An unemployed loner with intense ambition, Louis’ manic stare and spouting of management-speak clichés learnt online lead most who meet him to give him a wide berth. Unable to find normal employment, Louis chances upon lone shark cameramen filming a car crash on an LA freeway, to sell the images to TV networks. Seeing the same footage on the following morning’s news, Louis decides this could be the vocation for him.
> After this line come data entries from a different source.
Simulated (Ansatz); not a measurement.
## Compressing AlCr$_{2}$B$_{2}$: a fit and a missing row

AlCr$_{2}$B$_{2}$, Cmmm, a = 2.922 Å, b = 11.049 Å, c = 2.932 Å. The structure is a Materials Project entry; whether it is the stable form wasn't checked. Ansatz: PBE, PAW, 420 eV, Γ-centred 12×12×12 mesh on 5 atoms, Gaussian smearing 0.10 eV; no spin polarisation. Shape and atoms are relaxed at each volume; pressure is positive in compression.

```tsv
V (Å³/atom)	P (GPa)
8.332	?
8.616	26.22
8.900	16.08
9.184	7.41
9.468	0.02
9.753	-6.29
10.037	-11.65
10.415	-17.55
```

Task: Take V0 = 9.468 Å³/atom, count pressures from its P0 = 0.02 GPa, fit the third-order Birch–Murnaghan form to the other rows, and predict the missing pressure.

Acquiring a basic video camera, police radio interceptor and hapless assistant Rick (Riz Ahmed), Louis is soon hot footing it to accident scenes and jamming his lens into the faces of the dying and injured. Peddling his ill-gotten wares to a local TV station, he encounters hard-bitten director of news Nina Romina (Rene Russo) who, valuing ratings over morals, urges Louis to bring her footage of “victims that are white, well off, injured at the hands of the poor or minorities.” Her wish is Louis’ command and, being a resourceful type, he doesn’t stop there. Being first on the scene means he can ‘dress’ his ‘set’ as he wishes – dead body not quite in the best light? No matter, Louis will move it. And soon he graduates to not just videoing the news but orchestrating its creation – no matter the cost.

Jake Gyllenhaal is extraordinarily good as Louis. Gaunt, haunted and obsessive, we’ve no idea what gutter he crawled out of, but he’s so disconcertingly real it simply doesn’t matter. A timely and deeply, darkly troubling satire, Nightcrawler looks at our increasing appetite for ghoulish news stories and asks just how low can we go in the quest for TV ratings? Perhaps the most disturbing aspect is just how plausible some of it seems.